I am a huge fan of Anthony Capella and his fabulously charming foodie fables, The Food of Love, The Various Flavours of Coffee  and The Empress of Ice Cream, all amongst my favourite foodie reads.  So when I read that he had just released a new book, I didn’t even bother reading the blurb as I knew that it was going to be good.  Doing this can lead to a few surprises and in the instance of Love and Other Dangerous Chemicals it most certainly did.

Now, by the title, I was expecting that it was a love story, and it was, kind of, sort of.  And I guess also, by past experience, I assumed (wrongly) that it was going to be another foodie read. I am not sure why, but perhaps it was the suggestion of ‘chemicals’ in the title, that made me expect that maybe, it was going to include some sort of Heston Blumental laboratory creation in the way of molecular gastronomy, and while it did ‘touch’ momentarily on this subject matter, I was way off base (way off) in my assumptions.

What I didn’t expect was that it was going to end up being one of the best reads that I had read in a long time, it was going to make me laugh out loud (constantly) and I was going to learn a great deal about that mythical of womanly affectations… the orgasm… yes, you read right.


This book is hilarious, for all the right reasons.  I would describe it as an intelligent read… if you are a 50 Shades die hard, while not suggesting for a moment that it is not an intelligent read (cough), you are probably not going to like this book.  But if you want to read something really different that makes you laugh for the most ridiculous of reasons, then you are going to loooove Anthony Capella‘s latest triumph.

As with all of Anthony Capella’s reads, he takes love and the many human follies that accompany it and exploits its vast array of anomalies.

In a nutshell, Love and other Dangerous Chemicals is about the somewhat awkward Steven Fisher, a brilliant biochemist who is in search of the cure to FSD (Female Sexual Dysfunction – women who don’t or can’t easily have orgasms, if you need me to spell it out for you).  He develops a drug, which is essentially a female version of Viagra, but there is a complication…

Enter Annie Gluck, a sexually disinterested student of English Literature who, at the request of her boyfriend (and supervisor), enters the KXC79 research program headed by the previously mentioned, endearing, yet somewhat socially handicapped, Dr Fisher, who endeavour to ‘cure’ her of her ‘disinterest’. What ensues is a repartee of deceit, misunderstanding and treachery as everyone clambers to get their hands on this female wonder dru,g when it may really all be down to that unfathomable emotion… love.


Without spoiling the story, Love and other Dangerous Chemicals explores the enigmatic female orgasm in such detail that the reader will tend to feel like they have completed a PhD of their own, enlightening to say the least!  Who would have thought that humans share such close behavioural links with Bonobos.
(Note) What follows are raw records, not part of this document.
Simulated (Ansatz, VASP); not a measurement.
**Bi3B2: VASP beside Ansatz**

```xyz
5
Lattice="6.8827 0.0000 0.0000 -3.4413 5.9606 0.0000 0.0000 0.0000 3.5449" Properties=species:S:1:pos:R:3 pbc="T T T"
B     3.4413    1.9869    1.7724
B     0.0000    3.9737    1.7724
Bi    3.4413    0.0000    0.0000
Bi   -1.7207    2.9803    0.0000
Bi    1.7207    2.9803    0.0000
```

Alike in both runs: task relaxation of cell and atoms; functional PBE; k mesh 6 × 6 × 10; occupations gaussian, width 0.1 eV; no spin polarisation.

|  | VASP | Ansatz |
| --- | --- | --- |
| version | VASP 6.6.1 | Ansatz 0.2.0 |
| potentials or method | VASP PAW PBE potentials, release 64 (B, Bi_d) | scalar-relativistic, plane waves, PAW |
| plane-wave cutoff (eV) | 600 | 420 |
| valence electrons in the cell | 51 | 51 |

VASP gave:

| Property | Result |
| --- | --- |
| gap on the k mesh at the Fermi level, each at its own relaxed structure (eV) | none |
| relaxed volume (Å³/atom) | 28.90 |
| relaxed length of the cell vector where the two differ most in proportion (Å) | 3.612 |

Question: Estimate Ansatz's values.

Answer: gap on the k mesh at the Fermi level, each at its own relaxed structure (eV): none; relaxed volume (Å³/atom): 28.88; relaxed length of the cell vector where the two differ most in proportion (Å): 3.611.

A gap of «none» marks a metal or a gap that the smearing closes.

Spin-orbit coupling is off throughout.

If you are a prude, be warned, this is a love story like no other, but it is without a doubt a FANTASTIC read and I loved every second of it.

What I loved most is the footnotes that Capella includes throughout the book.  Usually footnotes bore me to tears and are hardly worth reading, but these footnotes are not your regular footnotes and I frequently found myself bursting into fits of laughter as the footnotes took on a life of their own.

And then there are the ‘figures’ – if they don’t make you laugh, then clearly you have no sense of humour.

Lastly, it will have you wondering what sexual dysfunction really means and whether it isn’t all really down to chemistry anyway.

Please Anthony, hurry up and write another book – I finished this one way too soon.